She Speaks for All of Us

You Shall Not Crucify Humankind upon a Cross of Greed

Anders Hellberg

Greta Thunberg — climate activist, transatlantic voyager, teenager — protesting outside the Swedish parliament building in August 2018.

Casey Murray, Opinion Editor

In Washington the storm of impeachment is strengthening. In London the boisterous thunderhead of Brexit is looming. And in New York’s City the world’s leaders are gathering to discuss the steadily-warming climate behind the rising seas and burning forests and expanding deserts and dying reefs.

They were addressed on Monday by Greta Thunberg, our generation’s bravest and most passionate advocate for a global response to climate change. Her voice dripped with emotion and it seemed that her eyes were not far behind. She lamented what our forebears have done to our planet even as she called for change.

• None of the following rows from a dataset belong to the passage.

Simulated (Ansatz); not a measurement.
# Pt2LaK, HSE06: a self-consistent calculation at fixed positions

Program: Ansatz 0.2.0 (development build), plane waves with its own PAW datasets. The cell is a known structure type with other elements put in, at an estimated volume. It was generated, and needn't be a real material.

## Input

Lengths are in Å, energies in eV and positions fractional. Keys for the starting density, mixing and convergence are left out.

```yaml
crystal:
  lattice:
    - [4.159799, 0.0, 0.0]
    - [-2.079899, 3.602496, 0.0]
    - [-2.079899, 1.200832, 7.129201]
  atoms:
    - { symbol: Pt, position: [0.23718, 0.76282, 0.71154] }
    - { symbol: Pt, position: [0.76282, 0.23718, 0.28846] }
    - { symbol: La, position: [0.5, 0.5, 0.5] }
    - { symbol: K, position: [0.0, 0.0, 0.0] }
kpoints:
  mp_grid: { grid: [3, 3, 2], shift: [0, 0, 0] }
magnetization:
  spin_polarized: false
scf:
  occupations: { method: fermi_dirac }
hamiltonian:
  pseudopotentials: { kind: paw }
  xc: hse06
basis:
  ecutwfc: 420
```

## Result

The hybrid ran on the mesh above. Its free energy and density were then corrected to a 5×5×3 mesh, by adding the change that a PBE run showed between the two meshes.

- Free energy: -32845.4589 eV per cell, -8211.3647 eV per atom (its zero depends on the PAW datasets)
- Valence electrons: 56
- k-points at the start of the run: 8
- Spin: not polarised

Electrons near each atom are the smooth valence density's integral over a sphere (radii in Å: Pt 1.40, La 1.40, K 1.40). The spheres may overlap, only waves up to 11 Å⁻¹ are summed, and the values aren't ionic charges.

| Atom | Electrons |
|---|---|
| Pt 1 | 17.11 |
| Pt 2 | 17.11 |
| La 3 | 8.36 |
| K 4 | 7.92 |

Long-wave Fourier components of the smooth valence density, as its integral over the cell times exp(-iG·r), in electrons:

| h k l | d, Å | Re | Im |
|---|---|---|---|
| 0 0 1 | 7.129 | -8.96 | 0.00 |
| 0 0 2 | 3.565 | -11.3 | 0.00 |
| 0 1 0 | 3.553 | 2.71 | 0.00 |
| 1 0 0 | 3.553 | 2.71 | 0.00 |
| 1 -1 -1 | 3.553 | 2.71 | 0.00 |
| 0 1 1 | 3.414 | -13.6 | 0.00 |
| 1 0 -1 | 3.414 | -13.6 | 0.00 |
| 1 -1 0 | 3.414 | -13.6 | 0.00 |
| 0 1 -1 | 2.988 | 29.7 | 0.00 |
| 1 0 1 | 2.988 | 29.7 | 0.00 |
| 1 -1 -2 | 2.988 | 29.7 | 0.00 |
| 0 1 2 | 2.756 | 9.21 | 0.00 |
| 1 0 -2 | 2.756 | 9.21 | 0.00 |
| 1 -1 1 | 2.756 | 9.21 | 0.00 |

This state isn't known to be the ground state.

That change came from the most unlikely of places — President Donald Trump. The president of the United States of America, a 73-year-old man who escaped the Vietnam War by the good graces of “bone spurs,” made fun of a 16-year-old girl who overcame Asperger’s and sailed across the Atlantic Ocean to speak before the leaders of the world.

 

 

 

 

 

 

 

 

 

 

 

 

 

 

 

In his infantile tweet Trump elevated the standard operating procedure of politics — divert from the matter at hand — many, many notches. He listened to Greta’s words, which were more eloquent and passionate by far than anything he has uttered to date, only to turn them around entirely in the most demeaning way possible. She is not a “very happy young girl.” She is an activist in the mold of Mohandas Gandhi and Martin Luther King Jr, notably spearheading last week’s nonviolent climate strike that drew four million protesters.

Casey Murray
The valley of Iceberg Lake in Glacier National Park, Montana. Most of the park’s namesake glaciers have already disappeared — and the rest are on track to follow suit within a decade.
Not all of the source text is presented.